The Last Night

The last night at home always comes so much more swiftly than I think it will. I love the first night, when my long-planned trip stretches ahead of me. There is usually some kerfuffle to find my sheets (a mystery – why can’t I keep track of them from one trip to the next?) and there is unpacking, and sleep-deprived mildly surreal conversations with my parents over snacks that sit strangely in my stomach. There is that first glorious shower after the long flight, and unpacking because I like to have all my clothes nestled into their home-time dresser and my suitcase stowed away and out of sight; I don’t want to be reminded that I will have to leave again all too soon.

The last night always comes all too soon. The days flit away, heedless of my attempts to hold them back, my mind grasping and snatching at thin air. To no avail. I count down the last few full days, their poignancy mounting as each one passes. The last trip to the mall, the last trip downtown, even the last trip to the recycling center takes on the weight of impending nostalgia.
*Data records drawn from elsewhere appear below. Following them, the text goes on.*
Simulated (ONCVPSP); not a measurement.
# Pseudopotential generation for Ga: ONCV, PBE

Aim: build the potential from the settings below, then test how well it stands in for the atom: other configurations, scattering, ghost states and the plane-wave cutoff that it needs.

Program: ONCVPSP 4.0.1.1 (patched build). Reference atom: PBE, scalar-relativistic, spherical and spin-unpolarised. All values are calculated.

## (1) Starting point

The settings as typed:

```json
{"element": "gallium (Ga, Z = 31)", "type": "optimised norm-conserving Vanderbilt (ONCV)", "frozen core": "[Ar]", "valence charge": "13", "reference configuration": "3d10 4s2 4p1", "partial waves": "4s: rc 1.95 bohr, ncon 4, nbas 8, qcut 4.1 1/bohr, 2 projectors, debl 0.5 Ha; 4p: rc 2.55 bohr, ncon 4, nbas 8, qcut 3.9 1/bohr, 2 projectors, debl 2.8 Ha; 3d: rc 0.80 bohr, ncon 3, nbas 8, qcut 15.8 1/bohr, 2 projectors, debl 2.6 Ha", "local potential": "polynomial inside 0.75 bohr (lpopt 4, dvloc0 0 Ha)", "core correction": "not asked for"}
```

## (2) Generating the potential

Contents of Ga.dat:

I start to gather things that are mine. My glasses had taken up residence in the cupholder of my mother’s car, my sunglasses and my earbuds on an end-table near the door where they are easy to grab on the way out for a walk. I deposit my little presents for next-trip me: toothpaste and a new pack of toothbrush heads, pads and tampons, sometimes even a can of soup or some frozen Kind bars in the freezer (not this time, though – I just ate the last one!). I lug the suitcase back out and fill it, trying to stuff this feeling of home, familiar and safe and beloved, in among the socks and books and Reese’s candy (can’t find it in Italy), but you can’t capture it. Somewhere between the floor of my childhood bedroom and unzipping the suitcase on the other end, it evaporates and I am left hollowed out with homesickness.

I always recover from it (and, indeed, am always sad for whatever season is ending whenever I am on my way back here, be it summer in Italy or pre-Christmas festivities) but from where I sit now, in my cozy chair in my beloved childhood home with the wind swishing through the trees I’ve loved all my life, the travel day and the first few days back in Europe stretch ahead, lonely and disorienting. The last night in my cozy bed – the best bed in the whole world, I swear it! – the last morning in my cozy chair, the last hours here in this house with my beloved parents, ever more conscious that my time with them is not infinite… it’s hard.

Sometimes I wonder if it would be like this, if I hadn’t chosen this type of life, with the pins of my heart tacked firmly into several quite distant parts of the map. Would I have lived around the corner, and had so much time with my parents I wouldn’t even notice it? Would I have lived somewhere else in the US, and would weekends stolen back at home been all the more rare because of limited US vacation times? Would I somehow still have arrived at 35 and the awareness that my time with my parents is not forever, and so every dinner, every coffee, every weekend with them is precious? Or would it have taken longer? I’ll never know, of course, but I think about it sometimes. I often want to ask some of my friends who stayed in the US if they are as aware of time passing as I am. I assume so, although I must admit that twice yearly visits really highlight the passing seasons and fleeting years.

For now, I will finish my work while trying to soak in the precious sound of the wind in the trees with at least some part of my brain. I will clean up the kitchen and lovingly wipe down those counters until next time, and prepare my coffee for tomorrow morning. I will sip my coffee trying to absorb the peace and familiarity of my room and not think too much about the impending rush. Then there will be the impending rush, and eventually I will shut that door, and try to stopper my heart against the feelings of time passing and things ending, and by this time tomorrow night I will be a third of the way across the ocean, and that much closer to the other part of my life.